A take home test is a very clear statement by management that your time is less important than their process.
As a professional, you only have your time and skill as your saleable assets. You have the choice of giving them away for free. You could, of course, take the test and then present them a bill for your services.
Another interesting question to ask would be: "How many of your senior management were hired as programmers who passed a whiteboard test or a take home test?" Clearly, according to the market myth, those who did pass were "the best and the brightest". It only stands to reason that upper management is composed of programmers.
Ball-pits are in plain sight, if you choose to see. Ball-pit companies who whiteboard and use take home tests are also in plain sight, if you choose to see beyond the "best and brightest" market hype.
I really respected a Lisp legendary programmer, Daniel Weinreb. He worked at ITA software on airline reservation software. We had many discussions. I'd love to have worked with him. But ITA has the same testing game and I couldn't convince myself to bother. I'm certain I could pass their tests. I've been programming in Lisp since the 1970s. And ITA was a 5-star restaurant kind of company. But those tests are a "Clown-Nose" warning to me. I just walked away.
Walking away has a cost. But so does management games like quarterly status reviews, yearly performance reviews, monthly reports, 1 to 5 rating scales, etc. Clueless management does things like make a rating scale of 1 to 5 and then fires the 5 performers. They have never heard of the Deming Prize (https://en.wikipedia.org/wiki/Deming_Prize), and never bothered to learn what Deming makes painfully obvious. You really should watch Demings Red Bead test https://www.youtube.com/watch?v=ckBfbvOXDvU
Ball-pits and Clown-noses are a sure sign that managers are not well trained, indeed that they are not themselves professional managers.

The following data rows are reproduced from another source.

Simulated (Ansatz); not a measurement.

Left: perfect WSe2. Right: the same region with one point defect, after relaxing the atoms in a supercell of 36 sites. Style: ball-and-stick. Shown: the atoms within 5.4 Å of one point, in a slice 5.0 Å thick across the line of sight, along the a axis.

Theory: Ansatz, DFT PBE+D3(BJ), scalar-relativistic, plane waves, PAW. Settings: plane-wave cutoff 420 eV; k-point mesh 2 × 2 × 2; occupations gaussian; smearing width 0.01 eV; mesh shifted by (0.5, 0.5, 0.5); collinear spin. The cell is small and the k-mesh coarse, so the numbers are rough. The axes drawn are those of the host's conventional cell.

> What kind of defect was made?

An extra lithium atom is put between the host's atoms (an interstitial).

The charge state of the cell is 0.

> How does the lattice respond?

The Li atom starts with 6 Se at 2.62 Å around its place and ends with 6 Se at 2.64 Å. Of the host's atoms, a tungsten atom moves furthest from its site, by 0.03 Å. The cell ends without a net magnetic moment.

On the other hand, if you have a degree and years of experience, would a license matter? I wouldn't object to licensing for programmers. At least there would be common standards, not random whiteboarding.
Of course, you realize that licensing has a dangerous downside. If you're a licensed programmer and your company get hacked because of your bug, you would be liable. If your code fails to detect a pedestrian or fails to brake, you're liable for murder. If the Ariane rocket is destroyed and a multi-million dollar satellite is destroyed, you're now deeply in debt. If your Therac 25 software makes a mistake, again... murder. So be careful what you wish for.
At a robot company I worked for we agonized over this. Could a robot, driven by our software, accidently kill someone? To get around this we put up hardware safeguards; chain link fences with kill switches on gates, pressure pads with kill switches on floors, and any other hardware we could invent. In theory, we programmers were not liable, but if we were licensed we probably would have been.
So, yeah, license programmers. Require a degree. Require certification. Require certification in the language you use and yearly refresher courses. Require proof-carrying code. Require financial bonds to cover losses caused by your code. Require insurance to cover losses covered by your code.
That's probably a good solution to the whiteboarding issue.